Kazakhstan's naphtha-rich CPC crude saw its differentials reach a two-month low on Friday, as sweet crude differentials in the Mediterranean have dipped on weak refinery margins and as condensates offers from the US into Europe have added to the perception of a well-supplied market.
"CPC is still under pressure," said one sweet crude trader, adding that the crude's value had dropped over the course of the week.
On Friday, S&P Global Platts assessed Aframax cargoes of CPC Blend, basis CIF Augusta, at a discount of 61.5 cents/b to the Mediterranean Dated strip, down 22 cents relative to the 13-28 day forward Dated Brent market from Thursday, following a competitive trade in the Platts Market on Close assessment process. A one cent contango structure was included in the 10-25 days ahead assessment period. This is the lowest level since June, when it was assessed at minus $1.20/b.
European refinery margins for light end products such as naphtha and gasoline have remained weak over the past few months and, as a result, a number of refineries have chosen to prioritize running sour crude slates over sweet.
Another factor has been increased offers for US condensates from the US Gulf into Europe, as the spread between the two main crude benchmarks WTI and Brent has widened and with freight rates remaining at rock-bottom levels, making the arbitrage look attractive.

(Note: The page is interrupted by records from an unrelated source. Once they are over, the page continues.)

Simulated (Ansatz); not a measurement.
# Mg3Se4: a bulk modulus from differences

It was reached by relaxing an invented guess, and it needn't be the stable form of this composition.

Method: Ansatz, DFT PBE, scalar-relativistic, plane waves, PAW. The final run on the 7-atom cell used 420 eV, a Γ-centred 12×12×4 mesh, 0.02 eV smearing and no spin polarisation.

As a result, CPC Blend had been one of the crudes most affected by the bearish factors on sweet crudes in the Mediterranean, said trading sources.
"The front end is very depressed -- few buyers around, out of the region crudes competing and a flattening of the Dated structure is encouraging refineries to run down stocks first," said a second crude trader.
Additionally, a longer September-loading program for CPC Blend in September compared with August could be contributing to the bearish sentiment around the grade, said traders.
In the Platts Market on Close assessment process Friday, Glencore sold an 85,000 mt CPC Blend cargo loading August 29 to September 2, basis CFR Augusta, to Vitol at Dated Brent minus 70 cents/b.